A Reconstruction of Total Phosphorus in Two Minnesota Lakes

multivariate
statistics
ecology
diatom
Author

Matt Allen

Published

December 13, 2022

Introduction

This project uses data collected from lake sediment samples to reconstruct past changes in the environment. The focus of the current work is on reconstruction of Total Phosphorus. Sediment Core samples were collected from two Minnesota lakes. Layers of each core were then separated for further study. Fossil remains of Diatoms were counted and identified using a microscope. Diatoms are single celled algae that are abundant in lakes and leave behind an identifiable cell wall in sediments. There are many Diatom species and their community makeup can be used to reconstruct past environmental conditions. Also, a depth in the core can be dated to a past time period.

Description of Data

Ecologists collected a core sample from the two lakes. The data consists of counts of diatoms at the genus level for multiple depths of each core sample. A diatom calibration set and corresponding Environmental data set was used (Edlund and Ramstack 2006). The full calibration set consists of 155 samples with relative abundance of 759 diatom species in sediment samples from Minnesota lakes. The environmental data set has measurements of Total Phosphorus in each of the 155 samples. The calibration data set identified diatoms at a species level. However, the data only identified diatoms at the genus level. A limnologist selected species codes from the calibration set to replace the genus identification.

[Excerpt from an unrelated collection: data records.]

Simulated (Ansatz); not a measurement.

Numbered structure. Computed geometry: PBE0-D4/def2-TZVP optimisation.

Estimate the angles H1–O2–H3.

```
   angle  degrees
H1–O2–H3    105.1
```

Edlund and Ramstack (2006) give criteria of keeping diatom species if they have greater than 1% relative abundance in two or more samples, or greater than 5% relative abundance in one sample. Based on this criteria, diatoms identified with genus Nitzchia in Lake 1, and genus Cymbella, Cavinula and Acanthocerus in the Lake 2 could have been kept for analysis. Since they were not identified by collaborator, they were removed. For the calibration data set, the Edlund and Ramstack criteria were applied. However, this removed species identified in the data set, so they were added back. Species codes ACHEXILI, MELVARIA, CAVJAERN, and ACOZACHA would be removed by criteria, but were kept because of their abundance in the collected data. As an example, MELVARIA had the highest relative abundance in the data set, but only accounts for 1.79 % of Diatoms in the calibration set.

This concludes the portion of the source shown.